In Memoriam


In Memoriam
Performing Art (Instrumental Piece)
An Interpretation of “Laüstic
Medieval Romance: Magic and the Supernatural (YHU2309)

Artist’s Remarks

Music, to me, is a universal storyteller that evokes powerful emotions which words cannot describe. Similarly, love is a nebulous and subjective concept, often also indescribable. The Lais by Marie de France is a collection of poems that explore different forms and boundaries of love and suffering. “Laüstic”, in particular, connects love and music in the form of birdsong; the song of a nightingale represents the connection between two distant lovers. I thus decided to reimagine “Laüstic” from The Lais as a 3-minute orchestral piece. I chose to write it as an orchestral piece to allow for more fluidity, conventional flexibility and elaborate nuances which enhance the emotion and imagery exhibited by the music. This piece is titled In Memoriam as it is written in memory of the life and death of the nightingale in the poem, and concomitantly, the love it represents. Initially, the nightingale flies freely albeit in the distance, then it gets trapped and murdered, yet is remembered forever after. The stages of the nightingale’s life in the music parallel stages of the relationships between characters in the poem. The structure of the piece also mimics the poem’s, as it moves from describing love in the private sphere to the invasion of the public sphere into the private to quash that love. The emotion of the piece hence intensifies suddenly after a calmer beginning to reflect the tragic narrative of the poem. The piece is written in the key of A minor to communicate tragedy, predominantly using the harmonic minor scale, where the seventh scale degree is raised to create a stronger pull towards the tonic or root note. This strong pull is intended to evoke the emotion of unfulfilled desire and longing exhibited throughout the poem.

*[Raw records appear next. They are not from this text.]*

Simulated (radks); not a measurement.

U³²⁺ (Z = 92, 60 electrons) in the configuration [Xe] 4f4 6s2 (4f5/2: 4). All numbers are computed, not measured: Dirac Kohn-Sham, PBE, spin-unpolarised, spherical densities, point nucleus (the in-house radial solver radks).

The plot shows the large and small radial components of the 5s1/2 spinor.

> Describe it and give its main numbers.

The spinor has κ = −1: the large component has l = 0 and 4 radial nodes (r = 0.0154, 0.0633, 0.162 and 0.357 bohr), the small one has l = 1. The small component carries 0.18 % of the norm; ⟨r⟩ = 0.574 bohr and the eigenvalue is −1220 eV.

In Memoriam begins with a light flute melody accompanied by subtle undertones of strings to introduce the nightingale. The high tones of the flute are intended to form an image of a bird flying high in the distance. This section has a three-beat rhythm (3/4) indicating movement and wavering stability. It also establishes the distant yet dynamic relationship between the married woman and her neighbour, the knight. From 00:00 to 00:07 of the piece, I played an ascending, then descending flute melody, reminiscent of a bridge going over an obstacle. This was to reflect how the lovers manage to somewhat overcome the “great high wall of dark-hued stone” (38) between them. The increased ambience and reverberation effects imitate the sound of a large hall, thus exacerbating the feeling of distance. These first few seconds establish the secret and distant connection between the lovers that the free-flying nightingale represents. The overall sombre melody also foreshadows the tragic turn of future events.

The next section is introduced by bar chimes that create a transition into an enchanted, magical and dream-like space, mirroring the poem’s description of summer. This section exhibits the lovers’ time together with a syncopated and playful rhythm played by the harp to evoke the joyful emotion of their love. The soft and peaceful tones of the harp are also evocative of a lullaby, as the lovers saw each other at night as they listened to the nightingale’s song. The undertones from the synth are intended to create an ethereal and dream-like soundscape to reflect the magical and otherworldly quality when the “moon shone” as the lovers met (69). The effect of the background synth strings is a feeling of simultaneous distance and immersion, similar to how their love is physically distant, yet intimate and secret from the public. This is coupled with nature sounds I recorded from a forest to reflect the natural descriptions of summer and birdsong in the poem, and the association of nature with love and desire. The chord progression of this section is Am, G, F, G. This simple palindromic progression is intended to reflect the reciprocative relationship of the lovers as they “could toss tokens to each other, throw little gifts, lover to lover” (43-44). This section also has a 4-beat rhythm (4/4) unlike the first section. I wanted to create a sense of irony that their fleeting time together has the most stable time signature of the song. This is to parallel how Marie criticises the constructs of courtly love and the jealous husband trope in the poem. The tone of the poem seems to support the secret and unlawful relationship between the wedded woman and her bachelor neighbour, while painting her husband as the villain despite being legally in the right. The husband is referred to as a “spiteful boor” (116) while the neighbour is directly contrasted as “not a boor” (148). Hence, the sweet and short interactions between the lovers imply that their relationship is more stable and healthy than that of the woman and her husband, as he controls and guards her. Yet, this idyllic and enchanting relationship is only a transient fantasy. The changing time signature shows that events are ever-changing, and warns against getting comfortable with a false sense of secret stability. True enough, the end of this private fantasy is signified by the sound of descending bar chimes.

The middle section leading up to the climax of the piece encapsulates entrapment. The combination of percussion and random, spasmodic and dissonant strings is intended to portray the nightingale flapping its wings desperately trying to escape being trapped. I used tritones, also known as the devil’s interval, to create the dissonant and unsettling atmosphere. This feeling of entrapment and being stuck reflects how the lovers are also trapped – they never meet physically and will never do so. The jealousy and selfishness of the husband has also trapped the wife. The sudden, loud cracking  sound created by several drums played consecutively imitates the violent and sickening snapping of the bird’s neck by the husband. The former bass drum beats resemble a heartbeat, which stops suddenly at the snap to symbolise the death of the nightingale and coinciding heartbreak of the wife. This heartbreak is a reimagination of the visual image of literal heartbreak in the poem when the dead nightingale “bloodied her breast” (119).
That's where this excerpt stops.